The Fisherman and His Wife
From Grimm's Fairy Tales.
There was once a fisherman who caught a magical talking fish that promised to grant wishes if the fisherman let it go.
Now, the fisherman was a simple fellow with a contented mind and few desires. He didn't have any wishes and decided to let the fish go free.
When the fisherman returned to his dilapidated little hut and recounted the story to his wife, she was furious.
“Go back to the sea and find that fish,” she demanded, “and ask for a new house, now!”
The fisherman yielded. He found the fish and relayed his wife's request.
“It is done,” the fish said and instructed the fisherman to return home.
When he got home, he found his wife sitting on the porch in front of a magnificent new house. Her mood, however, had hardly improved.
“Old fool,” she called out to him, “you found the magic fish that grants wishes and this is all you asked for? Go back to it and ask it to make us kings.”
Again, the fisherman obeyed, though a bit reluctant. He found the fish again and relayed his wife's new request.
“It is done,” the fish said and disappeared beneath the surface of the water.
When the fisherman got home, he was stunned by the awesome palace in the place of his old hut. He greeted his wife, now a king, only to find that she wanted more.
“There are many kings but there can only be one emperor,” she reasoned. “Go back to the magic fish and ask it to make me an emperor.”
Yet again, the fisherman had to look for the magic fish and, again, he reported his wife's wish.
It went on like this several more times. Each time, the fisherman would return home to a dissatisfied wife who wanted more. Soon, however, the fish was fed up.
“You will no longer receive anything,” it told the fisherman. “Go back to your little hut.”
The fisherman returned home for a final time. This time, he found his poor wife sitting miserably on the ground in front of the original dilapidated hut.
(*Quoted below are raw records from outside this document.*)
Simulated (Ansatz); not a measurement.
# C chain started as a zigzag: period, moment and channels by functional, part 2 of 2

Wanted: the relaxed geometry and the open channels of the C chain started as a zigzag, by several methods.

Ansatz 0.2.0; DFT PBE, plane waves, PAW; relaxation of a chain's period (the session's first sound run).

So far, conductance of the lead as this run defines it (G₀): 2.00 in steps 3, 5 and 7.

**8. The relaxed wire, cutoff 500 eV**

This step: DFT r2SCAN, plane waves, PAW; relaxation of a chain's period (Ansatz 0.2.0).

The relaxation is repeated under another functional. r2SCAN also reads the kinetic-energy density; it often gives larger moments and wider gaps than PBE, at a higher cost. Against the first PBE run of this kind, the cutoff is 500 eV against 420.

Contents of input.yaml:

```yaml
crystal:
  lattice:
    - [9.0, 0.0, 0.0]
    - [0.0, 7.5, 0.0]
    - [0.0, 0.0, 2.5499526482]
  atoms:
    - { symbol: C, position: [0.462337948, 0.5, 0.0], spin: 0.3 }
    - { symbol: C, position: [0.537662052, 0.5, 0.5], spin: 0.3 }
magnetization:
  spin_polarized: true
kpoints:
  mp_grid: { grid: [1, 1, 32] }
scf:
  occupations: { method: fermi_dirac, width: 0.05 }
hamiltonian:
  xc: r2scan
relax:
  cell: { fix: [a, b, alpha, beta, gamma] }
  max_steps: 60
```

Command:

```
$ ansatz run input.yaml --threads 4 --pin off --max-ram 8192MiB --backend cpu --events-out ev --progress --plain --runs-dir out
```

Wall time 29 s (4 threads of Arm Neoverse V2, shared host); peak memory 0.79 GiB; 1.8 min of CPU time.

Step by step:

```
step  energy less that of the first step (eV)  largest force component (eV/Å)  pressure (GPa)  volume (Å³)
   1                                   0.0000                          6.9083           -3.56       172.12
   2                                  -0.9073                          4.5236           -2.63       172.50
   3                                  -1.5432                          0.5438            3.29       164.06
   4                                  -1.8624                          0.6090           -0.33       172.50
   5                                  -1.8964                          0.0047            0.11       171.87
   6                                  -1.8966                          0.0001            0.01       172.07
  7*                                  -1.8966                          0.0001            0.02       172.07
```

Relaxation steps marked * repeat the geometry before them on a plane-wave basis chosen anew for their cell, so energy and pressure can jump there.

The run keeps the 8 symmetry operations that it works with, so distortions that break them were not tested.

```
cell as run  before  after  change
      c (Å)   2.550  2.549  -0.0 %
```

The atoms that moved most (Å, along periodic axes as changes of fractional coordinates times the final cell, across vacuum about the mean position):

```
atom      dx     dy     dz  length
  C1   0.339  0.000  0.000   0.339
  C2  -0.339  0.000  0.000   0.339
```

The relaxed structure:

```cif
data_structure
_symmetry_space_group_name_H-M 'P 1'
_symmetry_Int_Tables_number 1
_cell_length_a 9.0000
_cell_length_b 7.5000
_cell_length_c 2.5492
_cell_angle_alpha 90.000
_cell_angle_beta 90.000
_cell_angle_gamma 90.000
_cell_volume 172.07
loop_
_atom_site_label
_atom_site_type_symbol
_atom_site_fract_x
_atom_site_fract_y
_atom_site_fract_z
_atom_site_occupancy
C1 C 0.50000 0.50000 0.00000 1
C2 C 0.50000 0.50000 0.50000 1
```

And there they live to this very day.
As the saying goes, “the grass is always greener on the other side.” It's what author William B. Irvine calls hedonic adaptation. We all experience this when we badly want something—be it money, cars, houses, careers or even companions—and how almost as soon as we acquire it we lose interest.
Instead of chasing after every next proverbial bone or rainbow, Stoics advise us to appreciate what we have. It's not that we shouldn't strive for better. It's just that we ought to be mindful of our goals while also committing to not take what we already have for granted.